Friday, 3 August 2012

Queen Anne, Copyright and Illegal Numbers

I have spent a lot of time as a web scientist and open access advocate considering the role of copyright in the web, where by "considering" I mean "banging my head against a wall" and by "role" I mean "trump card for the intellectually bankrupt but politically powerful".

Three hundred years ago, the English crown invented a new kind of property which it declared to exist in the written expression of ideas, and which it granted directly to the individuals who created those written texts. Copyright declares that anyone who creates a new piece of written text becomes the only person who has the right to make a copy of that text. Publishing a text or CD used to require that the creator made (printed or burned) as many copies as were necessary and readers simply acquired a pre-copied item. In the Web, the creator makes available a single item (on their web server's disk) and then to read the page the readers have to make their own copies using their own computers' browsers.

The Web has created a new kind of user experience and raised all kinds of expectations that are not compatible with the idea of copyright; different people would like to reconcile these differences by either changing the Web or changing the notion of copyright.

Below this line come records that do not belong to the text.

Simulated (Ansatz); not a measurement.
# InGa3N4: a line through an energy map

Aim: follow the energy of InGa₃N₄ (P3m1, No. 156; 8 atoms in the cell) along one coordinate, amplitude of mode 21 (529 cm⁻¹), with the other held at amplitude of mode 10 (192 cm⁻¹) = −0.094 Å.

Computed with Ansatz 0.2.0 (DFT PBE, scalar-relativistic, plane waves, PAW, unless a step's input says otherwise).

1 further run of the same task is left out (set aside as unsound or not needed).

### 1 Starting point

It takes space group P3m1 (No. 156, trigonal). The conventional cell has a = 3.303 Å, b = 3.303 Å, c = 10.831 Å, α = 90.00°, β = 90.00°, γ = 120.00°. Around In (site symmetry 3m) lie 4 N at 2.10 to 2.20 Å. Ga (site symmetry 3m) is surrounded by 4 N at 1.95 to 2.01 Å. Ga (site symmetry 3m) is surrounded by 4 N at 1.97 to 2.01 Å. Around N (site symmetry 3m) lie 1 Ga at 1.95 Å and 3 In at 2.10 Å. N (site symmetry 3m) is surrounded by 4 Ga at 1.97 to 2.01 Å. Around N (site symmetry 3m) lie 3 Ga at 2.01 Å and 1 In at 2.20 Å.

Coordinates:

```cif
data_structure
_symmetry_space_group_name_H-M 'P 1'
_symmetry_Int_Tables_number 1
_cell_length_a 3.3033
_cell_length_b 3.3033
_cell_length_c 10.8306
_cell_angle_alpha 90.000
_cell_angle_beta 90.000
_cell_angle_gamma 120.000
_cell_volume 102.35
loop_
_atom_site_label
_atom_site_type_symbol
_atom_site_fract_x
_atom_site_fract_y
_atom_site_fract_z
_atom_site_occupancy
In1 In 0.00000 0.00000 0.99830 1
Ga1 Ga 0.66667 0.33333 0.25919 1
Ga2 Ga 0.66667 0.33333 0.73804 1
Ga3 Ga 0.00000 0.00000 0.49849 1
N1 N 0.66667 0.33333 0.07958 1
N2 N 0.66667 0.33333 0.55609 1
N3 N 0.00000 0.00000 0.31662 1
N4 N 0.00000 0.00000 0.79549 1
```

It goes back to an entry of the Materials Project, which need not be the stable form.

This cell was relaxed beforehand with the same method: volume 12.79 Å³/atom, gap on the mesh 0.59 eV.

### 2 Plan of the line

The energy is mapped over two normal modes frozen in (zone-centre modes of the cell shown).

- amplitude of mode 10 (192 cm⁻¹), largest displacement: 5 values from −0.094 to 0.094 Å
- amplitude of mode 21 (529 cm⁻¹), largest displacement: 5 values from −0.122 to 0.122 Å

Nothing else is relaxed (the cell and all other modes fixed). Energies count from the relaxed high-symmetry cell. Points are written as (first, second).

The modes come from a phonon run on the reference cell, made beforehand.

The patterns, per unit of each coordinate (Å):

Copyright controls the expression of ideas; it stops one person stealing and using using another person's work, but not stopping them using their ideas. However, now these ideas are expressed digitally, there is more at stake than a piece of text.

Copyright doesn't just apply to novels or articles; it has been argued that it applies to very much shorter forms of communication such as emails and tweets. All of these things are stored as documents or files on a computer; they are sequences of bytes that have to be interpreted according to some coding scheme (e.g. ASCII, Unicode, plain text, HTML or Word). 

Imagine the tweet "I am a pink hotdog". It is brief, but as far as Google is concerned it is original and has never been written before in any other document, and asserting my own copyright would seem to be justified. When I save it in a file on disk, I can use the od command to either show it as a string of characters, or a very long number (in hexadecimal format). I can then translate that hexadecimal number into a more usual decimal format.

textI   a m   a   p i n k   h o t d o g

As far as the computer is concerned, the very long number and the stream of characters are equivalent data. If the law says that no-one else is allowed to reproduce these characters, it is the same as saying that no-one else is allowed to reproduce this number. If these words are not allowed to be stored in a computer system as a document, then this number is not allowed to be stored in a computer system as the output of a calculation. In other words, copyright not only assigns property in the expression of ideas, it also assigns property in the use of numbers. Effectively, once you write down an (admittedly large) number, it becomes illegal for anyone else to use it until 70 years after you die.

I doubt that Queen Anne foresaw this outcome when she created legislation "for the encouragement of learning". I'll leave it as an exercise for my students to work out how many illegal numbers there are, and how much of which range of numbers they infest. See Wikipedia for other examples of illegal numbers.